Re: Some git performance measurements..

Nicolas Pitre <nico@xxxxxxx> · Wed, 28 Nov 2007 22:59:37 -0500 (EST)

On Wed, 28 Nov 2007, Linus Torvalds wrote:

>  - the index accesses are much more "random": the initial 256-way fan-out 
>    followed by the binary search causes the access patterns to look very 
>    different:
> 
> 	0: 28367707
> 	136: 18867574
> 	140: 221280
> 	141: 745890
> 	142: 284427
> 	143: 338
> 	381: 9787459
> 	377: 394
> 	375: 255
> 	376: 248
> 	3344: 29885989
> 	3347: 334
> 	3346: 255
> 	3684: 7251911
> 	1055: 12954064
> 	1052: 386
> 	1050: 251
> 	1049: 240
> 	1947: 10501455
> 	1944: 382
> 	1946: 262
> 
>    where it doesn't even read-ahead at all in the beginning (because it 
>    looks entirely random), but the kernel eventually *does* actually go 
>    into read-ahead mode pretty soon simply because once it gets into the 
>    binary search thing, the data entries are close enough to be in 
>    adjacent pages, and it all looks ok.
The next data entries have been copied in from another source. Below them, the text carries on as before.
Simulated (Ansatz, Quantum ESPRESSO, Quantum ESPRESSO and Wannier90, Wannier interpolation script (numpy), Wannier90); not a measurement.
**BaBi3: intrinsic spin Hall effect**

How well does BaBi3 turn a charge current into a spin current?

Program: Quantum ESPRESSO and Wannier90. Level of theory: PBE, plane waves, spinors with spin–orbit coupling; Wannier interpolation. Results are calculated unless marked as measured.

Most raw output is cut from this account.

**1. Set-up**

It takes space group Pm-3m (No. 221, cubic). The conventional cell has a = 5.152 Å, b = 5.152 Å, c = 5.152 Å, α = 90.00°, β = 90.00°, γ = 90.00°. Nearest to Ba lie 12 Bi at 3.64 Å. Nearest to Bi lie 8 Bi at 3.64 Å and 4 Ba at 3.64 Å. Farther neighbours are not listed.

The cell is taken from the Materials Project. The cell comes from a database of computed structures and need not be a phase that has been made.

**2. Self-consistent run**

Did you try with version 2 of the pack index?  Because it should have 
somewhat better locality as the object SHA1 and their offset are split 
into separate tables.

> That said, I think there's something subtly wrong in our pack-file 
> sorting, and it should be more contiguous when we just do tree object 
> accesses on the top commit. I was really hoping that all the top-level 
> trees should be written entirely together, but I wonder if the "write out 
> deltas first" thing causes us to have those big gaps in between.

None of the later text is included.